The UK’s financial regulator is looking at ways to improve liquidity management in the country’s £11tn asset management industry as part of a post-Brexit review of how it regulates the sector following a blow-up in the pensions market last year.
On Monday the Financial Conduct Authority announced a consultation on how it could improve its current regime for regulating the UK’s 2,600 asset management firms. The regulator said it was seeking to boost competition, encourage innovation and protect investors.
The FCA said that future rules around liquidity management — which determine how funds ensure they can meet investor requests to withdraw their money — must be looked at in the context of “the good functioning of markets” as well as “protecting consumers” in light of the “growth of the funds industry”.

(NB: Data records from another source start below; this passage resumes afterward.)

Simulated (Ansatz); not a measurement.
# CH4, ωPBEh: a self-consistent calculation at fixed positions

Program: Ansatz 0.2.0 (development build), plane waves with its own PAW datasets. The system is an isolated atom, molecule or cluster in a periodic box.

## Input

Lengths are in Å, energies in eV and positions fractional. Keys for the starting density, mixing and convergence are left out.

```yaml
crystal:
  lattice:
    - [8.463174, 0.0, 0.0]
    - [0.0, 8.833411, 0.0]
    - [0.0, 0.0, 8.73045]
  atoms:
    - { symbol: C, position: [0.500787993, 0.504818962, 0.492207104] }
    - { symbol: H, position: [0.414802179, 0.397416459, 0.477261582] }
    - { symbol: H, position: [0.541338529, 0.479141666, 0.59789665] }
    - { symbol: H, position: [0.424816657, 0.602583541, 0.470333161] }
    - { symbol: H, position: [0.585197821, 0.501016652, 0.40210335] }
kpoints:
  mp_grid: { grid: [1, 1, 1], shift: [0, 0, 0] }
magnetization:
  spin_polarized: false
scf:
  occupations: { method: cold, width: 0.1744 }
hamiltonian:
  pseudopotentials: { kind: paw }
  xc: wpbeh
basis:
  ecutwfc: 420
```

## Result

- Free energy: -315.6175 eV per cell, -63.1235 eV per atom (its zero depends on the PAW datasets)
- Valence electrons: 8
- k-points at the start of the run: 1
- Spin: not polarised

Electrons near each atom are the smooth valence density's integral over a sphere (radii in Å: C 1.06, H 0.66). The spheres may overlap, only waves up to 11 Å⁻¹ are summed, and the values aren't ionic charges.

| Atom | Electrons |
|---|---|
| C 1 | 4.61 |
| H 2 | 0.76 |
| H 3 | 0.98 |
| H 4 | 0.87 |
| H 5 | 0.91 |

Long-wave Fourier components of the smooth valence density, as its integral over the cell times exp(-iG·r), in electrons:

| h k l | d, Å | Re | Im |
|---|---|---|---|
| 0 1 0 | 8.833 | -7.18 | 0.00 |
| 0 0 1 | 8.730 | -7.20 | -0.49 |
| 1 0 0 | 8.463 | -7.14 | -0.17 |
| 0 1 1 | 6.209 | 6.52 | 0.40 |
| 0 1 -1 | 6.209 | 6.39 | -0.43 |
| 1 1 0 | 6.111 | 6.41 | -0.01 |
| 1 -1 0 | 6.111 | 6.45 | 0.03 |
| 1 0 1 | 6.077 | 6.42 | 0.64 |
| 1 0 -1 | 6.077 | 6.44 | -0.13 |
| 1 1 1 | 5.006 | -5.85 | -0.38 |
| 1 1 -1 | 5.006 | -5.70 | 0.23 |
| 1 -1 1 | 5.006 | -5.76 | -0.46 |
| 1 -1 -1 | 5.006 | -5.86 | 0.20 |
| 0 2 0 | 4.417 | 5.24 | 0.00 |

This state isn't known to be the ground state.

A sell-off in the gilts markets last autumn exposed liquidity and operational weaknesses in the market for liability-driven investing, a popular strategy among the UK’s “defined benefit” pension funds to help manage their funding risks. The crisis threatened to destabilise the wider financial system.
A spike in bond yields in the aftermath of then chancellor Kwasi Kwarteng’s “mini” Budget triggered collateral calls on thousands of pension funds that used hedging contracts, forcing the plans to rapidly sell assets including gilts to replenish collateral.
The liquidity crisis spilled over into other parts of the market, including real estate, prompting several asset managers to restrict withdrawals from property funds because they were unable to handle heavy demand from investors.
The crisis came as the UK prepared to redraw its financial regulation rule book in the aftermath of Brexit. The FCA, and the Prudential Regulation Authority, which regulates Britain’s biggest banks and insurers, must transpose thousands of pages of EU law into new UK legislation.
The UK government and regulators have promised that the new approach will be more flexible to changing industry dynamics, and more appropriate for the British market, and insist that the reforms will not lead to a wave of deregulation that could sow the seeds for future crises.
As they undertake the mammoth job, UK regulators have grown increasingly concerned about the broader market fragilities that were highlighted in recent blow ups such as September’s pension fund meltdown.
The Bank of England’s Financial Policy Committee, which is responsible for identifying risks building in the financial system, has repeatedly cited “challenging liquidity conditions” as a potential flashpoint, prompting the central bank to launch what it says is the world’s first stress test of market liquidity.
Meanwhile, the PRA is pushing banks to more carefully scrutinise the threats their asset management clients are exposed to, including liquidity risks.
The UK’s actions come amid a broader global push to tame risks that have migrated from the now heavily regulated banking sector into other parts of the financial system, including hedge funds and asset managers.
The FCA said on Monday that it is looking for areas where rules might be “limiting the potential for innovation or efficient use of modern technology”. It highlighted the transformational potential of fund tokenisation, in which investors are issued with digital tokens instead of traditional shares or fund units.
Leonard Ng, a partner at law firm Sidley Austin in London, welcomed the FCA consultation but said “the UK should be sensitive to the likely high costs and disruption that would result from a major overhaul of its asset management regulatory framework”.
The deadline for submissions in response to the discussion paper is May 22.